Dario Romani

Greenhorn

Posts: 13

posted 13 years ago

I am trying to understand the concept of "position", as it relates to data structures and as it is defined in the book "Data Structures and Algorithms in Java", 2nd. Ed., by Goodrich & Tomassia. For those who don't have access to this textbook, the concept is also explained in an article by same authors at the following link:

http://www.cs.brown.edu/cgc/jdsl/papers/access.pdf

I am a little confused and I was wondering if someone could help me out.

Sorry for the long post but I wanted to provide background for those who don't have the textbook.

Reference 1

--------------

According to the textbook, "A position is itself an abstract data type that supports the following simple method:

element():Return the element stored at this position

Input: NoneOutput: Object

Reference 2

---------------

Code fragment 5.3 (p.199) in the textbook shows a class called DNode that realizes a node of a doubly-linked list and implements Position.

class DNode implements Position {

private DNode prev, next;// References to the nodes before and after

private Object element;// Element stored in this position

// Constructor

public DNode(DNode newPrev, DNode newNext, Object elem) {

prev = newPrev;

next = newNext;

element = elem;

}

// Method from interface Position

public Object element() throws InvalidPositionException {

if ((prev == null) && (next == null))

throw new InvalidPositionException("Position is not in a list!");

return element;

}

// get and set methods.....

}

Reference 3

---------------

In Section 5.3.3 (p.209), in section entitled "Implementing a Sequence with an Array", the book defines a soultion where "..we store a new kind of position object in each cell of A, and we store elements in positions. The new position object p holds the index i, and the element e associated with p."

Reference 4

---------------

In section 6.4.1, a section entitled "A Vector-Based Structure for Binary Trees", on page 264, states:

"The level numbering function p suggests a representation of a binary tree T by means of a vector S such that node v of T is associated with the element of S at rank p(v). ........

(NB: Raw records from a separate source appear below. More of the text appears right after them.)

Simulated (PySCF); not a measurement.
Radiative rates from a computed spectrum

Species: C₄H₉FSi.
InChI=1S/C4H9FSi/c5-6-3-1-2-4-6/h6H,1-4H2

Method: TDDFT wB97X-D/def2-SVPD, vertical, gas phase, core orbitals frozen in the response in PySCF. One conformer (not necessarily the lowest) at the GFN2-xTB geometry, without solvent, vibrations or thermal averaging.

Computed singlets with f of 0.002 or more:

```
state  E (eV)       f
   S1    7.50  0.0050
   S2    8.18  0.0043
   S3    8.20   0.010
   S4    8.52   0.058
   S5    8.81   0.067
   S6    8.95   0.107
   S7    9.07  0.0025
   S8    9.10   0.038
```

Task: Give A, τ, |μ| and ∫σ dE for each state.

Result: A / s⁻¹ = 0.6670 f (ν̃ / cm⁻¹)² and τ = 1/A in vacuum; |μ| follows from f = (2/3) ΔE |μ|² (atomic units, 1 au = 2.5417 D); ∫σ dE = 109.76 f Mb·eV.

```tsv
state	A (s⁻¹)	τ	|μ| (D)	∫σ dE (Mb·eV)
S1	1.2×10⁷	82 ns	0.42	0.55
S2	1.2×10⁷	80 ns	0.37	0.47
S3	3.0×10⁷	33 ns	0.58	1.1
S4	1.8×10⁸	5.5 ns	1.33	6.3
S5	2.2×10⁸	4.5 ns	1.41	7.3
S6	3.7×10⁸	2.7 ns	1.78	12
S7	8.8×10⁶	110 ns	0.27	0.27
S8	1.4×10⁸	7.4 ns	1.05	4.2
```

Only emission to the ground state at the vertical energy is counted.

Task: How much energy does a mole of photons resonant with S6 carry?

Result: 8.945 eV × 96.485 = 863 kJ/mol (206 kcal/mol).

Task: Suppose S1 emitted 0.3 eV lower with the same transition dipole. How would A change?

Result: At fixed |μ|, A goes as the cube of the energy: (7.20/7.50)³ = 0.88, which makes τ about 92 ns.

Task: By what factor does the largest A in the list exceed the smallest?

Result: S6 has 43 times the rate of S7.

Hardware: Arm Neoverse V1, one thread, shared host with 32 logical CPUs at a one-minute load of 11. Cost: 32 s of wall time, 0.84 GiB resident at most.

Such an implementation is simple and efficient, for we can use it to easily perform the methods root, parent, leftChild, ......... by using simple arithmetic operations on the numbers p(v) associated with each node v involved in the operation. That is, each position object v is simply a wrapper for the index p(v) into the vector S."

Reference 5

---------------

In Section 12.2 entitled "Data Structures for Graphs", subsection 12.2.1 entitled "The Edge List Structure", on page 547, it states:

"In this representation, a vertex v of G storing an element o is explicitly represented as a vertex object. All such vertex objects ares tored in a container V, which would typically be a list, vector, or dictionary. If we represent V as a vector, for example, we would automatically think of the vertices as being numbered. ..... Note that the elements of container V are the vertex positions of graph G.

Vertex Objects

The vertex object for a vertex v storing element o has instance variables for:

- A reference to o

- Counters for the numbers of incident undirected edges, incoming directed edges, and outgoing edges

- A reference to the position of the vertex object in container V.

End of references

-----------------

I am tryng to set up Java classes to implement a graph using a vector implementation of an edge-list data structure.

My first step is to set up a class representing a Vertex. I will ignore the instance variables for edge counters mentioned above to keep it simple. I also want to add an instance variable to give the Vertex a name (e.g., vA, vB, etc.).

So following fromt he textbook (see Ref.5 above) I have set up the following class:

public class Vertex implements Position{

private String vName;

private Object vCargo;

private Position vPos;

//constructor

public Vertex(String n, Object o, Position p) {

vName = n;

vCargo = o;

vPos = p;

}

//get and set methods go here

//implementation of element() method of Position interface goes here

}

At some point I am going to have to use the constructor to create new vertex objects.

Question 1: What I will be passing to the constructor to represent parameter p ?

Question 2: What exactly should the element() method return? Just vCargo? or an object that includes vName and vCargo? Or an object that includes vname, vCargo and vPos?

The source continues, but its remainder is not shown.